When to Use Synthetic Voices: An AI Voice Guide for Your Brand
Fueled by the voice tech boom, everybody who’s anybody is building out a content audio strategy for their brand.
Voice search and voice assistant technology using synthetic, artificial intelligence and human voices are becoming increasingly popular, and the need for brands to have a voice representing them on these growing audio-based mediums is expanding. Brands are contemplating if they should use a synthetic voice in their communication strategy.
The voice you select to represent your brand will have an impact on how and if customers trust you. You’ve spent a ton of time already considering how your brand can be authentic and trustworthy but now it has a literal voice that people will be interacting with on Amazon Echo, Google Home, the latest Apple HomePod and HomePod Mini, not to mention other voice-powered technology. We’re aiming to educate and inform you on this fast-changing voice technology landscape, so you, and your brand, don’t get left in the dust.
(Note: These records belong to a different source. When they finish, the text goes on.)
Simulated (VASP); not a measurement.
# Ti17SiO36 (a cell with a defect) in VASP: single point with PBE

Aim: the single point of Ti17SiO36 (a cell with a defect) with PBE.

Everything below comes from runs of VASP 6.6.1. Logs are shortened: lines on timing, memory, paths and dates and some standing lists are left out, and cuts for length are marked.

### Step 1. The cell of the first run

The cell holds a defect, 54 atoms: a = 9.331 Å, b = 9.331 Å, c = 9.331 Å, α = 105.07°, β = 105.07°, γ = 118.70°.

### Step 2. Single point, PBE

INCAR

In this article, we introduce a Synthetic Voice Decision Making Matrix that helps you decide when to use a synthetic voice or a human voice and talk about the pros and cons of synthetic voice and human voice.
When Should a Brand Use a Synthetic Voice?
There’s been a lot of debate around the use of synthetic voice in audiobooks and other work historically done by professional voice talent. When, if ever, is it better for a synthetic voice to be used instead of a real one?
We’ve thought deeply about this over the years and developed a framework to communicate when and where it’s appropriate to use a synthetic or AI voice. Allow us to introduce the Synthetic Voice Matrix, a two-by-two grid that places the duration of the recording on the x-axis and the state of the content on the y-axis.
X Axis: Duration of the Recording
While most of us think of voice overs being at least 15 to 30 seconds for a commercial, audio ad, or even short video, there are some situations when the voice is heard for mere seconds, like a bus stop arrival announcement or elevator floor arrival announcement.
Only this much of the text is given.